September 26, 2012

Communism for Culture Club

The Chinese woman, the guerrilla leader, and the Russian

We decided to study Communism for this month's Culture Club.  It's interesting, really, how we came to study it.  We heard a piece on NPR about Regina Spektor's family having fled from communist Russia, which led Hannah Jane to ask what Communism was.  When I described it, it of course sounded kind of nice.  I found myself saying, "I know that sounds idealistic and good, but it's a system that doesn't work.  It's not good.  Our country spent a lot of time fighting against Communism."  They, of course, asked why.  I didn't have much of an answer.  I realized that I was never taught about Communism in school, other than that it was evil, so I didn't really know.  "How 'bout we learn about it for Culture Club?"  Cheers all around!

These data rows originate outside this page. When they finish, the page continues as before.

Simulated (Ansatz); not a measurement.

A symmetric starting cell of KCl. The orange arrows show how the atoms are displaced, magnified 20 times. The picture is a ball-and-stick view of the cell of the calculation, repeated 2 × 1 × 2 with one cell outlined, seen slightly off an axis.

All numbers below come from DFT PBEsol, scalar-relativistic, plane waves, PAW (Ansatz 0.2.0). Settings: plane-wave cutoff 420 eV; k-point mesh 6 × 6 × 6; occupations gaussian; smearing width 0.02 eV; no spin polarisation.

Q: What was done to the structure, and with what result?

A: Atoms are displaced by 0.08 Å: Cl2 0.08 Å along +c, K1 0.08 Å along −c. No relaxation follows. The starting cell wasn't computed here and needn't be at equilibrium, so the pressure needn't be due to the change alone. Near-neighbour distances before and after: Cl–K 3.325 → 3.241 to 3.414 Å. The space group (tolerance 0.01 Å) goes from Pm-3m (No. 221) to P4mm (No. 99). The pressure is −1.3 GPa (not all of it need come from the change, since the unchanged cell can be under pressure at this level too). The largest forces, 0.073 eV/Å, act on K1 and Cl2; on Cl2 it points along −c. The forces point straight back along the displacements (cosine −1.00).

We hadn't gotten started on our studies yet when I was sitting on the banks of the lake watching the kids splash around with a friend and I mentioned that we were going to learn about Communism and I hoped it wouldn't offend the other Culture Clubbers.  We always tend to end up presenting something sort of controversial, it seems.  My friend said, "No one should be offended!  They need to understand!  I mean, we're practically living in a Communist society already!  If people don't understand, it will just get worse!"  She then surveyed my face to try to figure out if we were on the same political team.  I tried to look neutral.  She went on about how our country is heading towards Communism and I realized that this is a sentiment I hear a lot now, during election season, and I couldn't help but wonder if the people saying it were ever really taught anything about Communism or it, like me, they were just told that it's bad and that's enough.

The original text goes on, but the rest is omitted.